We then set about trying to take the van back, I say trying as the address that was in their book, that we took over an hour to navigate too, isn’t actually the address that we needed and with very little time to spare we only just managed to get it back in time.

An enormous sense of relief was felt by all, not merely for the fact that we wouldn’t have to sleep in that cramped little tin room another night but also for the fact that we didn’t get charged for the damaged we did to the other vehicle.

Words cannot describe how well we all slept that night, but suffice to say we didn’t venture out too early the following morning

For as long as I can remember one of the things that I have always wanted to do is see a whale in its natural environment, I remember sitting in front of the TV with my dad watching countless David Attenborough wildlife documentaries and longing to be able to see them up close for myself.

Unfortunately we always seem to have been in the right place at the wrong time on this trip, in western Australia we were one month too early to go swimming with the whale sharks although they had already been spotted, in SA we were three weeks too early to see the whales at the great Australian Blight although they had already been spotted, it really didn’t look as if it would ever come to fruition.

So you can imagine how excited I was when we casually walked around the harbour and there in giant letters written on the side of a giant boat were the giant words “Whale watching starts here Saturday May 14th”.

Hang on a bloody minute, today's Sunday the bloody15th, I thought to myself, bloody hell we may actually get to bloody do this!

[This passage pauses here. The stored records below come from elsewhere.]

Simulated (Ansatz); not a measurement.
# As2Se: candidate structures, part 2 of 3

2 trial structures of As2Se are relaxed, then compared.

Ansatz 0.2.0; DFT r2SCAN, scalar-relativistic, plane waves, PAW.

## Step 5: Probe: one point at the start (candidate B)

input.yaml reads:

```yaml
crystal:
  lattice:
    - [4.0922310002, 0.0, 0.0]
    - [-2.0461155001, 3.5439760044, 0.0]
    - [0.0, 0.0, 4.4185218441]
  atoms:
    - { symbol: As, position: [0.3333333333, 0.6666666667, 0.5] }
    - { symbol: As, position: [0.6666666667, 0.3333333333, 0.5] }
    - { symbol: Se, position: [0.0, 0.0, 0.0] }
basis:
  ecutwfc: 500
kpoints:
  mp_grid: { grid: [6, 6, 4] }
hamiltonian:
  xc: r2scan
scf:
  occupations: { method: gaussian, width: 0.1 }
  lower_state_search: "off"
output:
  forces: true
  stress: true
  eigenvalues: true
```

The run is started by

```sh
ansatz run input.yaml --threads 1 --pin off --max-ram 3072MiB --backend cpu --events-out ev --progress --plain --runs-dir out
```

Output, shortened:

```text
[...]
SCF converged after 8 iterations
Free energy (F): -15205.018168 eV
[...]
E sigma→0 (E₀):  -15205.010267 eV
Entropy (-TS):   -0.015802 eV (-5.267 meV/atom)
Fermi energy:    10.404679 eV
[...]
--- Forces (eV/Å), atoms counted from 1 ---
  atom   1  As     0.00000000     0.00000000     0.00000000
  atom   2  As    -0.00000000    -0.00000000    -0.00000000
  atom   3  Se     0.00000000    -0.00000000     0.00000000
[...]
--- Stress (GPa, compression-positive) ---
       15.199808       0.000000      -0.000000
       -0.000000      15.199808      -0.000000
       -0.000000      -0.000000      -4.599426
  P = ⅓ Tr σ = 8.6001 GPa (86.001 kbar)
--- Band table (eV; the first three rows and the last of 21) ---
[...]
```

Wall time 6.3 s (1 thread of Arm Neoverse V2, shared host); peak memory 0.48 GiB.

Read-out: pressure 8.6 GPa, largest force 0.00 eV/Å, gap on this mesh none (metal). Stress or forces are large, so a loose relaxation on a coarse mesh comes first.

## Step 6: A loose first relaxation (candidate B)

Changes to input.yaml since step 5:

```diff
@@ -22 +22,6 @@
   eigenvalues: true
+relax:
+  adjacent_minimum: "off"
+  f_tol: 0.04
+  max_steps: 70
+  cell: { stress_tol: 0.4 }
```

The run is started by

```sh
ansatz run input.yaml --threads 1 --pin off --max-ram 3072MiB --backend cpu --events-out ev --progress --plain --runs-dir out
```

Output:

So you can imagine how incredibly disappointed I was when we bounded recklessly up to the door to find it completely locked up and showing absolutely no signs on life.

So you can imagine how amazingly happy I was to learn that we had just missed them, but they would definitely be there the next morning and that yes they had indeed spotted whales yesterday.

So you can imagine how bloody frustrated I was when having woken Pauline and Tyler up at the crack of dawn so that we could go out on the first boat of the day, we discovered that in fact the first boat of the day was 12:45 as they weren’t running the morning ones until peak season.

So you can imagine the look that my wonderful family gave me having realised that I had dragged them around the harbour at stupid o'clock in the morning for absolutely nothing.

So you can imagine how completely unamused they were at the suggestion that we should hang around outside the booth until it opened 4 hours later, and how eventually I let them convince me to do something else for the remainder of the day.

So you can imagine how wonderfully ecstatic I was the following day when we turned up at 12:00 and there in all of her glory was the wonderful little lady who was going to exchange my hard earned currency for the 99% guaranteed chance of seeing these majestic creatures!!

So you can imagine how unbelievably gutted I was having spent just over three hours on what turned out to be the bumpiest boat trip since the titanic and not having seen a single poxy thing in the water.

Still, on the bright side, we may not have seen whales that day but we did bare witness to some of the most impressive projectile vomiting seen since the Exorcist.

What made it even more spectacular was the fact that this magnificent multicoloured mucus marathon was being generated by the fruit of my loins.

If the whales had decided to pick that precise moment, to jump out of the water and have a giant whale orgy, nobody would have noticed as everyone on board, including the staff, were completely transfixed on Tyler’s regurgitating abilities, waiting in eager anticipation for his head to start rotating and his body to levitate.

What was even more incredible was the precision with which he managed to direct his streams of stomach soup, practically missing the floor entirely he landed the vast majority on our 1 week old camera and the remainder on the sleeves of my new fleece.

So thankfully we didn’t see any whales on that voyage because if we did the mere thought of lifting my vomit drenched arm towards my vomit splattered face so that I could peer through the vomit encrusted camera is a little too much for my stomach to handle.

So you can imagine the look I gave to the guy on the way out who very gingerly handed me a free return trip for the following day!

On the bright side if we had returned Tyler would have lost enough of his body mass that we could have probably taken him as carry on hand luggage and saved ourselves a fortune on the flight to New Zealand.

We have done a little over 20,000 kms around Australia and still haven’t seen hardly anything, so as I am writing this from my seat on the plane to New Zealand, I feel a mixture of regret, relief and sadness.

I regret not having been more organised, for not having rented a 4x4 to go further into the heart of the country, for not having planned our visit in advance to ensure that we were in season for everything that we wanted to do and for not having more money to really be able to experience everything the country has to offer.

I am relieved that in a country where everything is trying to kill you from its tiniest wildlife right through to the pedestrian crossings that change to red as soon as you step foot on the road and force you to sprint across to avoid carnage, we somehow managed to survive it all.

But most of all I am genuinely quite sad to be leaving, if it weren’t for the dollar being so high I am sure that we would have probably stayed a fair bit longer and I am certain that one day we will be back and hopefully this time far more organised!